Well, it’s Superbowl weekend! Which is super exciting if you’re a fan of the two teams playing or of football in general.
I, personally, don’t happen to be such a fan, but am friends with many such folks. So, why not throw a Superbowl party? Only one that doesn’t have anything to do with football. Do it on Saturday so as not to interfere with the plans of any of those who do elect to watch the game. And offer up something that has all the same allure of this grand sporting event.
Something, for example, like the cinematic classic Grind.
Competitive event. Underdog story. Product placement. Mildly uncomfortable dance number in the middle.
What else can you ask for from a Super Bowl party?
Ah, yes, commercials. Well….I know! Tell everyone to bring one old thing that they’re looking to unload. The movie is an hour and forty-five glorious minutes. Pause it every thirty-five and allow the guests to put forth their best pitches as to why everyone else needs to have what they’re getting rid of. And let the bidding commence.
So break out your foam fingers. Recommend your attendees practice the wave. Wrangle up some artery-hardening food.

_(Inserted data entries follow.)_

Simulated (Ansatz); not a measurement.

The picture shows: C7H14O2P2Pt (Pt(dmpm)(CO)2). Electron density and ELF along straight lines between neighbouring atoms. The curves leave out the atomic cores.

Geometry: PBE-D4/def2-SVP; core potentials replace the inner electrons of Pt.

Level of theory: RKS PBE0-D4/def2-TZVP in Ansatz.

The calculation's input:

And get ready to scream at the TV.
Crackerjack dialogue to look forward to:
- “Wake up, and smell the desperation.”
- “Okay, you know what? I just got peed on.”
- “I’m gonna snap your neck like a glowstick.”
Tagline: Live Fast…Play Hard…Die Laughing…
For a Grind Super Bowl Garage Sale of your very own, here’s what you need:
- Grind (2003)
- Festive attire consisting of your favorite team shirts - whether they be in the traditional athletic vein or one of these bad boys, all that matters is that you’re cheering for someone.
- Things you plan to pass on to the next lucky individual (ex. Faux mustache collection minus the handlebar, fuzzy dice without the rope to hang them, Rubik’s Cube with half the stickers pulled off, etc.)
- Food. It doesn’t matter what, as long as it’s not healthy.
- A group of skateboarding road trip enthusiasts and/or folks in the midst of winter cleaning and/or people who believe you’re going to play “best of” clips of past Super Bowls in preparation for the big game.